Democracy makes it a much more complicated and time-consuming process to get from A to B, to build consensus, invest in and support those things that sustain long-term growth. It is not impossible to do that in democracies today, of course. Brazil has turned itself around, and India seems to be doing so. So there is something to learn from them as well.
And, as you point out in the example of California, we were able to do that at one time in the US.
But we’ve forgotten what it takes. Too often in some parts of the American political culture there is a narrative that simply says that “the government should provide stability and the private sector will take care of everything else.”
It doesn’t work that way. And it never has, even in the US It takes a commitment of resources and a long-term perspective. It is a bit like the way venture capital works. You don’t know exactly how things will unfold, but you have to have a portfolio of projects to try to create and capture emerging opportunities.
In the developing countries that are successful, they think more in terms of a complementary relationship between the public and private sector.
Saving and sacrifice
Gardels: Is there a cultural issue here? Do societies dominated by a consumer mentality have the political gumption anymore to save and sacrifice for the longer term?
Spence: I’m not sure I understand the underlying forces that have led us to short-termism and underinvestment. But I do know changing that is above all a political process of building consensus for responsible governance. Those who think all you need to do is cut taxes and everything else will fall in place are wrong.
For a country of our level of income and wealth, the state of the infrastructure has become an embarrassment. Why can’t we set a goal in America of having first-class infrastructure in 15 years?
Gardels: You said recently, “I have this gnawing feeling about the future of America. When people lose their sense of optimism, things tend to get more volatile. The future I most fear for America is Latin American: a grossly unequal society that is prone to wild swings from populism to orthodoxy, which makes sensible government increasingly hard to imagine.” You mentioned the Tea Party movement as one example.

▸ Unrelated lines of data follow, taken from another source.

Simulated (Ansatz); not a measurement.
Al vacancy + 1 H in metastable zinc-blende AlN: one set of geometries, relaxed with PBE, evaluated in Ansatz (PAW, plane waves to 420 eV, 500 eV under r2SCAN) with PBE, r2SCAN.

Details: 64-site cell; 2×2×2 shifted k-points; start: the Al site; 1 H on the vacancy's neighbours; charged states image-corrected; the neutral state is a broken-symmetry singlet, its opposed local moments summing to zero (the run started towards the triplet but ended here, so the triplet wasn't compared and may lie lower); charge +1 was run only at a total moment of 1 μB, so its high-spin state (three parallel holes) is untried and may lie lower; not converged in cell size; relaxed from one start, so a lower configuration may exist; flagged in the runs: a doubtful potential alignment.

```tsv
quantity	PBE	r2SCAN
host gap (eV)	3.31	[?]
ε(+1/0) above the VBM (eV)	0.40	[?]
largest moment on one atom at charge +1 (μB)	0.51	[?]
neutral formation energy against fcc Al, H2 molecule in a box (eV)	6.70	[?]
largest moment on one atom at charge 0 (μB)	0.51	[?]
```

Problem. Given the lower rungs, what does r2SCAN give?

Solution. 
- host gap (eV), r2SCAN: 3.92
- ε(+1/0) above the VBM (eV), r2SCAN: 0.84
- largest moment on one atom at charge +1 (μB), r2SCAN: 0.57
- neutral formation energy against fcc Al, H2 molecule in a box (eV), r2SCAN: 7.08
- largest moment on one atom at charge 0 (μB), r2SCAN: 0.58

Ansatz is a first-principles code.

What can be done to prevent the US from becoming like Latin America?
Spence: I don’t know how to get there politically. But I imagine there is still a non-ideological middle in America that is patriotic but not overly nationalistic. We were once a very pragmatic nation with the ability to compromise to move things forward.
If we believe what we say – that America is the land of opportunity for all and that is why people want to come here – then we need the policies that will make that actually true.
Many are worried about the stubbornly high US unemployment rate, but believe we will get back to normal after the recession is over. But going back to where we were is not realistic.
The emerging economies are going to be more than 50 percent of global GDP in the not-too-distant future. It is a changing world. We can’t afford to stand still and settle for endless political gridlock.
I think the US can change, but, to be honest, I just don’t see the political will at the moment.